But traveling on what feels like another planet means that you have to prepare for it – and that means packing the right things.

I myself have been to Iceland four times at this point – twice in the winter, and twice in the summer. Each season is a little different (in summer, you have long days and slightly more mild temperatures, whereas in winter the days are short and the weather can be colder), but the basics of what you want to pack for Iceland remain the same whether you're going in June or January.

Can you tell what season it is here? (Spoiler: it was August)

After my four trips there, I'm ready to share with you the ultimate Iceland packing guide, which includes everything you definitely need to pack for Iceland in any season.

(Scroll further down for detailed packing lists!)

5 Iceland packing essentials

Like many other islands around the world, the weather in Iceland actually doesn't vary *that much* across different seasons.
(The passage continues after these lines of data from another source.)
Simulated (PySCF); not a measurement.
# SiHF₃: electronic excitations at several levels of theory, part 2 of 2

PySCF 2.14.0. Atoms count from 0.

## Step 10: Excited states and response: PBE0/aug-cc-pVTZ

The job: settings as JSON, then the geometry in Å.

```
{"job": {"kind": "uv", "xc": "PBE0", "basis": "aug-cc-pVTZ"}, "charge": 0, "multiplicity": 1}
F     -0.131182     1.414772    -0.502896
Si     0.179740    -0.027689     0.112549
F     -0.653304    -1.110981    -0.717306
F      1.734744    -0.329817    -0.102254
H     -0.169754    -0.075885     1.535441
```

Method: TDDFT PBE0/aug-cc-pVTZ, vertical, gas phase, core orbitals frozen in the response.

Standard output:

In January, low temps in Iceland are around 27 degrees F, with highs around 35-37 degrees F. (So, honestly, not that cold for winter!) In July, high temps on average top out around 55 degrees F – so no, you probably won't ever need to pack shorts for Iceland.

Because the temperatures don't vary all that much, there are a handful of items that I feel like are essential to pack for any and every trip to Iceland. Items like:

1. Rain gear

Amanda in rain gear at Studlagil Canyon
Hiking in the rain sucks less if you have rain gear.

A good waterproof coat and waterproof pants are musts in Iceland, especially if you'll be doing any hiking, visiting waterfalls, or just plan to spend a good amount of time outdoors.

Rain in Iceland usually comes paired with wind, making umbrellas all but useless. When it's raining sideways, you'll be happy to have waterproof clothing on!

My go-tos are my Columbia Arcadia II jacket (buy a size up if you'll need to layer warm items under it), and my Columbia rain pants (though in winter I've taken these ski pants for added warmth).

My husband Elliot also has a Columbia rain coat, rain pants, and insulated pants.

Amanda behind Kvernufoss waterfall
Wanna go behind waterfalls? Then wear rain gear!

2. Waterproof boots

Just like you need a waterproof outer layer, you also need waterproof footwear for Iceland! Rain boots are never a bad idea, and waterproof hiking boots with good ankle support are essential if you plan to do any hiking.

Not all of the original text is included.